Warning: Story and video contain coarse language.
Veteran reliever Trevor May announced his retirement from baseball Monday, but not before firing several parting shots at his now-former employer.
During a Twitch stream, May, who spent this past season with the Oakland Athletics, ripped into A’s owner John Fisher for his perceived mismanagement of the franchise.
“Sell the team, dude. … Let someone who actually takes pride in the things they own own something,” May said. “There’s actually people who give a shit about the game. Let them do it. Take mommy and daddy’s money somewhere else, dork.”
Oakland fans urged the owner to sell the team throughout the season. May bashed Fisher, calling him an absentee owner who’s unwilling to take criticism in person.
“If you’re gonna just be a greedy fuck, own it. There’s nothing weaker than being afraid of cameras,” May said. “So that’s one thing I really struggled with this year – was not eviscerating that guy.”
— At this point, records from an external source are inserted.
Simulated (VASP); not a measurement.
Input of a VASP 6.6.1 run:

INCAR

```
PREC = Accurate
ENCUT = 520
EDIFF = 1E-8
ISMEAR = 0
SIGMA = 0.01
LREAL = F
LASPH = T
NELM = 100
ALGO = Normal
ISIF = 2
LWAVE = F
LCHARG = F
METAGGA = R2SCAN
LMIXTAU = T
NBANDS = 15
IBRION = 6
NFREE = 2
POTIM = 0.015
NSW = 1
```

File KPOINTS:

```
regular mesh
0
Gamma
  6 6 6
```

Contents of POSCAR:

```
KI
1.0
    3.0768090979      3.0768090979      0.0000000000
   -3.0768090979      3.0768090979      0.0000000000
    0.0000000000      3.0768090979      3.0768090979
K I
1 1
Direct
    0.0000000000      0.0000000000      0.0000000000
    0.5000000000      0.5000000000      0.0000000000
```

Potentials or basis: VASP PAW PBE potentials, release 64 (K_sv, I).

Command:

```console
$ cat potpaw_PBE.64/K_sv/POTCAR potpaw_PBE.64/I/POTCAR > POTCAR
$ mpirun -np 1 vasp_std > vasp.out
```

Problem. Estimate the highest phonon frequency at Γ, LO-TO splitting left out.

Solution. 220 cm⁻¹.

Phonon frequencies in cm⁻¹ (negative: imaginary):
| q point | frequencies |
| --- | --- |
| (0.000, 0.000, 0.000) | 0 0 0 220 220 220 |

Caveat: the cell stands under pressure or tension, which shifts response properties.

He added, “You shouldn’t have any (power) ’cause you haven’t earned any of it. … You got handed everything you have, and now you’re too soft to stand in front of (the team) or take any responsibility for anything you’re doing.”
Fisher first bought a stake in the Athletics as a partner of Lew Wolff in 2005, and he took over as the team’s managing partner in 2016. In recent years, he’s become a villain in Oakland for selling off the team’s stars to reduce payroll while openly flirting with a move to Las Vegas.
Earlier this year, the A’s announced plans to build a new 30,000-seat ballpark on the Las Vegas strip after attempts to build a new stadium in Oakland fell through. Fisher officially filed for permission to move the team in August.
May only pitched one season for the A’s, joining on a $7-million deal last December. He enjoyed a solid final season in the majors, collecting 21 saves along with a 3.28 ERA in 49 appearances.
May was originally a fourth-round pick of the Philadelphia Phillies in 2008. He made his MLB debut six years later with the Minnesota Twins. He finished his career with a 36-28 record, a 4.24 ERA, 520 strikeouts, and 33 saves across parts of nine seasons with the Twins, A’s, and New York Mets.
After struggling during the early parts of this year, the right-hander revealed he considered retiring because of anxiety, which was made worse by the implementation of the pitch clock.